A major theme at this year's edition of
IWSLT is the sharing of linguistic resources and tools among the participants to
make the evaluation more collaborative and fair. To this end, we ask that each
participant send us information about non-proprietary resources used in the
development of this year's submission so that other groups may also utilize these
resources for the various tasks. The deadline for submission ( see the schedule page ) is intended to give other participants time
to use the resources if they would like. Additional resources not included in data sets provided by IWSLT partners will be placed on this page.
It should be noted though, that participants do not have to provide resources directly. Nor are participants required to provide resources that they have acquired elsewhere and then have modified in some way (i.e. cleaned, corrected, enhanced, etc. ). In this latter example, a group would provide a reference and/or link to the original provider or creator.
Some examples of resources that can be used include:
- Publicly available aligned or monolingual corpora such as EuroParl or LDC data ( see below). It is possible that some of these resources have licensing fees but they should be "reasonable" and affordable by most research groups.
- Publicly available annotated treebanks.
Some examples of resources that can NOT be used include:
- Privately developed linguistic resources and/or corpora
- NIST or LDC data which require participation in an evaluation campaign. Some examples include data available for the GALE or TREC. ( i.e. resources with LDC catalog codes such as "LDCyyyyExx" or "LDCyyyyGxx".
- Publicly available linguistic resources which require high licensing fees.
If you have any interesting resources
that you would like to share with other participants or questions
concerning resources, you can send them to Cam Fordyce at info AT celct DOT it and put "[IWSLT07 Resources]" in the subject line.

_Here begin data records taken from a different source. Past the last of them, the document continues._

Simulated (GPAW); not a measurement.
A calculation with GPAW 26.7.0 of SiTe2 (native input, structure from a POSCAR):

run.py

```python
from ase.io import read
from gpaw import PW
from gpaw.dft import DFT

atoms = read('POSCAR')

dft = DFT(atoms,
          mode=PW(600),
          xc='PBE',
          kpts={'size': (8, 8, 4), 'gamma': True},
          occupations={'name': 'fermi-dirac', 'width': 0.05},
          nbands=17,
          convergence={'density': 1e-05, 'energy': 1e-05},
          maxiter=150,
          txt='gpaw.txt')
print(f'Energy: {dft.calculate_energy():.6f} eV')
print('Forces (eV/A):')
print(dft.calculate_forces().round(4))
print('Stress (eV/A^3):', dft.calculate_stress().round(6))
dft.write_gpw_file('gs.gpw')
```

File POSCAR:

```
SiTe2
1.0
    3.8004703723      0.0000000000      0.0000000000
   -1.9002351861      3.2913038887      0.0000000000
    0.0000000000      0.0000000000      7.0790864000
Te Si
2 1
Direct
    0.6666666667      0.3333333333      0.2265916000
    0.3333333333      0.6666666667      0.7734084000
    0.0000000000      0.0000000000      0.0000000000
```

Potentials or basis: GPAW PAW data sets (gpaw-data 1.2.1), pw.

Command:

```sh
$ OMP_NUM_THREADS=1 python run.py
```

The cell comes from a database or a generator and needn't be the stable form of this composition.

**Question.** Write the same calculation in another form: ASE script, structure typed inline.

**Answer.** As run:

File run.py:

Currently Shared Resources
The following list of resources includes resources provided by the organizers and participants. A few of the links are files. The web links have not verified. If you find broken links, please let us know and we will do our best to resolve the problem. The list below was updated on 26 June, 2007.
- The open source decoder, Moses, for SMT.
- Tool for building translation models, Giza++.
- Shell scripts for creating NBEST and 1BEST lists from the IWSLT07
lattices. The archive includes also a Perl script used to pre-process
the English reference files (development and test) and a small script for fixing a character encoding error in the Italian development data file, dev5b: Tool Archive.
- SRILM a toolkit for building and applying statistical language models (LMs).
- Champollian, a sentence aligner, which also contains a set of tools, such as an English stemmer, a Chinese segmenter etc.
- Buckwalter Arabic Morphological Analyzer Version 1.0: LDC2002L49.
- OpenNLP Toolkit.
- SilkRoad is a phrase-based statistical machine translation system, which consists of a set of utilities, such as a phrase extracter, three decoders, and some preprocess tools etc.
- Tokenizer for Penn Treebank.
- Steven Abney's Cass chunker.
- Adwait Ratnaparkhi's Maximum Entropy POS Tagger.
- Dekang Lin's NLP tools and corpora.
- Mona Talat Diab's Arabic lemmatizer/chunker.
- Masao Utiyama's NLP/MT software.
- Kyoto University's NLP tools.
- ChaSen morphological analyzer.
- Taku Kudo's NLP tools for Japanese.
- ICTCLAS(Institute of Computing Technology, Chinese Lexical Analysis System).
- Stanford University's Parser for Chinese
- Universitat Politècnica de Catalunya (UPC) MARIE Ngram SMT Decoder
- Arabic Morphological Analyzer MADA+TOKAN from Columbia University: contact the authors ( Owen Rambow and Nizar Habash ). See Nizar's website.
- USC ISI's Finite State Toolkit